Each non-parametric constraint \(A_{1}x+c_{1}\geqslant 0\) of \(\Delta _{i}^{'}(s)\) from (11) is transformed into the form \(A_{1}x+kc_{1}\geqslant 0\) and the rest of constraints are rewritten without any changes. For more details see Verdoolaege et al. (2011); Verdoolaege (2012).

While the algorithms implemented by Verdoolaege Verdoolaege et al. (2011); Verdoolaege (2012) in the ISL library (http://www.kotnet.org/skimo/isl/) are designed to compute overapproximations, Kelly et all. Kelly et al. (1996) in the Omega library (http://www.cs.umd.edu/projects/omega/) propose a heuristic algorithm to compute an under-approximation that does not guarantee calculating exact transitive closure.

5 Experimental results

The goals of experiments were to evaluate the effectiveness and time complexity of the proposed approach for calculating relation \(R^{*}_{kk}\) and using it in the modified Floyd–Warshall algorithm for loops provided by the well-known NAS Parallel Benchmark (NPB) Suite from NASA (http://www.nas.nasa.gov) and compare received results with the effectiveness and time complexity of techniques implemented in the ISL (http://www.kotnet.org/skimo/isl/) and Omega (http://www.cs.umd.edu/projects/omega/) tools. We have implemented the presented algorithms as an ANSI-C++ software module. The source code of the module was compiled using the gcc compiler v4.3.0 and can be download from: http://www.sfs.zut.edu.pl/files/mfw-omega.tar.gz. Experiments were conducted using an Intel Core2Duo T7300@2.00GHz machine with the Fedora Linux v12 32bit operating system.
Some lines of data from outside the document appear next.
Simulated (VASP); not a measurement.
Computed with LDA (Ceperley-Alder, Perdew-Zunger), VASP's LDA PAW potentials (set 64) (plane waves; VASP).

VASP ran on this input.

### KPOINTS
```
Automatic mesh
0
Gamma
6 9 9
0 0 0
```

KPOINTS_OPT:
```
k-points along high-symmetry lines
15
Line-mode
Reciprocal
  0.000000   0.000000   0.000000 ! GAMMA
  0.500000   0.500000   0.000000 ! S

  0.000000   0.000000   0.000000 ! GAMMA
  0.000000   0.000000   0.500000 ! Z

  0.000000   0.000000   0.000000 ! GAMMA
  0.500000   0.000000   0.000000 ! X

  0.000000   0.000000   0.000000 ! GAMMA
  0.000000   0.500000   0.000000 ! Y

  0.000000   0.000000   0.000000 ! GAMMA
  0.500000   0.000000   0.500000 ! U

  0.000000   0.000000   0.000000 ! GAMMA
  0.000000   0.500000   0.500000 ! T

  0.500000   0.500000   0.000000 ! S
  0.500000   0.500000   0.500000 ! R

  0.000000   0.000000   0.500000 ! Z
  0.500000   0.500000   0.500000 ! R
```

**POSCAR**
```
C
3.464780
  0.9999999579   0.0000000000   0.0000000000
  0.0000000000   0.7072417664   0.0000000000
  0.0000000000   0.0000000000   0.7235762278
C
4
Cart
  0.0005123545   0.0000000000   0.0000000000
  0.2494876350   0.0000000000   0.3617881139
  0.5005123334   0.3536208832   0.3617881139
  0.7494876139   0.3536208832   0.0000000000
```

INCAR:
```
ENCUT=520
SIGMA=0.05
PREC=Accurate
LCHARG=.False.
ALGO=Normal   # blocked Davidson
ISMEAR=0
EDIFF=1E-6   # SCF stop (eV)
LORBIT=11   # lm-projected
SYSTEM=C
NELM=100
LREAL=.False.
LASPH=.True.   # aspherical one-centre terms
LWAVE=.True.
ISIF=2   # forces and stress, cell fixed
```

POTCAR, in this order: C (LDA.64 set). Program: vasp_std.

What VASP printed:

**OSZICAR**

The implementation calculates transitive closure according to Algorithm 1 and permits to choose the three options for producing the relation \(R^{*}_{kk}\) by means of: (i) Algorithm 2, (ii) Omega, and (iii) ISL. Under our experiments, we have examined only such loops provided by NPB that expose dependences. There exist 75 imperfectly nested loops and 58 perfectly nested loops in NPB that expose dependences. The results of our experiments are collected in Table 1, where time is presented in seconds. The columns “Proposed algorithm”, “ISL”, and “Omega” present the time of calculating transitive closure by means of the Floyd–Warshall algorithm, where relations \(R^{*}_{kk}\) were calculated by means of applying Algorithm 2, the ISL, and Omega tools, respectively.

Table 1 The results of the experiments on the proposed approach to computing transitive closure

Analyzing the results presented in Table 1, we can derive the following conclusions. All techniques under experiments are able to calculate transitive closure for all NBP loops exposing dependences. The exactness of the presented approach is the same as that of techniques implemented in Omega and ISL. i.e., all techniques under experiments produce exact transitive closure for the same loops. Calculating relation \(R^{*}_{kk}\) by means of Algorithm 2 is less time-consuming in comparison with techniques implemented in Omega and ISL that reduces the time of calculating the transitive closure of a relation describing all the dependences in the loop by means of the Floyd–Warshall’s algorithm. For all loops, we obtained the shortest time of producing transitive closure.

The explanation is that each relation \(R_{kk}^{*}\) that we compose in Algorithm 1 (line 10) consists of two relations, \(R_{kk}^{+}\cup I\). If there are \(m\) disjuncts in the input relation, \(R_{kk}\), then the direct application of the composition operation just like in formula (11) may therefore result in a relation with \(2^{m}\) disjuncts that is computationally expensive. In general, applying formula (7) results in the number of disjuncts that is much less than \(2^m\). This permits us to conclude that the presented approach is faster than other well-known approaches.

6 Conclusion

In this paper, we presented a modified Floyd–Warshall algorithm, where the most time consuming part (transitive closure describing self-dependences in the program loop) is calculated by means of basis dependence distance vectors. We demonstrated how to calculate basis dependence distance vectors for parameterized program loops and how to apply them to calculate the transitive closure of a dependence relation describing all self-dependences among the instances of a given loop statement by means of basis dependence distance vectors.

This solution results in reducing the time of the transitive closure calculation of parameterized graphs representing dependences in program loops. Reducing this time is due to using a finite integral linear combination of basis dependence distance vectors to calculate the \(R_{kk}^{*}\) term in a modified Floyd–Warshall algorithm. Reducing the time of the transitive closure calculation was proved by means of numerous experiments with NPB benchmarks. The presented approach can be used for resolving many optimizing compilers problems: redundant synchronization removal (Presburger 1927), testing the legality of iteration reordering transformations (Presburger 1927), iteration space slicing (Beletska et al. 2011), forming schedules for statement instances of program loops (Bielecki et al. 2012). In our future work we plan to study the application of the presented approach for extracting both coarse- and fine-grained parallelism for different popular benchmarks.